1. “Because of My Poor Education”

Morrissey blasts his working-class education (a PE teacher molested him), credits music and television with helping him escape his Dickensian-like upbringing, and touts what he learned by devouring the poetry of Edward Lear, Hilaire Bellow, Dorothy Parker, Oscar Wilde, Steve Smith, W.H. Auden and John Betjeman.

3. “Sing Your Life”

During the late 1960s, Morrissey worshipped the Love Affair, the Foundations, and the Small Face but it is the sparkly arrival of David Bowie in 1972, featured prominently on the ITV pop show “Lift Off With Ayshea,” that Morrissey realized that “only in British pop music [could anything happen].” He writes that, at the time, and likely still, he thought that “all human activity is fruitless when pitted against the girls and boys singing on pop television, for they have found the answer as the rest of us search for the question. I will sing, too. If not, I will have to die.”

4. “I’ve Changed My Plea to Guilty”

After years of playing coy about his sexuality, the “asexual” Morrissey describes his two-year relationship with photographer Jake Walters, which began in 1994. “For the first time in my life the eternal ‘I’ becomes ‘we,’ as, finally, I can get on with someone,” he writes. However, Morrissey stops short of labeling himself gay. Instead, after his book’s publication, Morrissey denied being gay. “In technical fact,” he said in a statement, “I am humasexual. I am attracted to humans.” Just not many of them, he added.

5. “Such a Little Thing Makes Such a Big Difference”

Morrissey wasn’t as enamored with the The Smiths’ song “There Is a Light That Never Goes Out,” suggesting to band mate Johnny Marr that they leave it off the album The Queen is Dead. Morrissey writes that “it is often a relief to be wrong,” since the song became – and remains – one of the most popular songs by The Smiths.

6. “We Hate When Our Friends Become Successful”

Morrissey claims that the creative team behind the sitcom Friends invited him to perform with Phoebe (Lisa Kudrow) at the show’s fictional café, Central Perk.

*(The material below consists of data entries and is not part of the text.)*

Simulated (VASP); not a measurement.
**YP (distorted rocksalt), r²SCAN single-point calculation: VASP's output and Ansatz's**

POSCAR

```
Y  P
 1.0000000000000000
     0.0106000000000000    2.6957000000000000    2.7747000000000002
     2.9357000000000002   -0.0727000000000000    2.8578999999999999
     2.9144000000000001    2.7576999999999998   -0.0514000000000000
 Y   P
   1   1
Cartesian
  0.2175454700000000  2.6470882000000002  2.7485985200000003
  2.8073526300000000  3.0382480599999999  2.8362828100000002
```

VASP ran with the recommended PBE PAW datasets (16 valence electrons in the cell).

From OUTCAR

7. “I Know Very Well How I Got My Name”

Morrissey knows why you don’t like him and doesn’t care. “Whenever I’d overhear how people found me to be ‘a bit much’ (which is the gentle way of saying the word ‘unbearable’), I understood why. To myself I would say: Well, yes of course I’m a bit much—if I weren’t, I would not be lit up by so many lights.”

8. “Something is Squeezing My Skull”

He devotes less than 20 percent of the book’s sprawling 457 pages to his time with The Smiths, complaining about their record label and how the group’s singles allegedly underperformed. Morrissey is less forthcoming about the band’s eventual dissolution, though he lays some of the blame at Marr becoming envious of Morrissey’s rising star.

9. “I’m the End of the Family Line”

Morrissey thinks little of children, describing how he and his friend Tina Dehghani talked about having a baby – what Morrissey called a “miniature mewling monster” – together.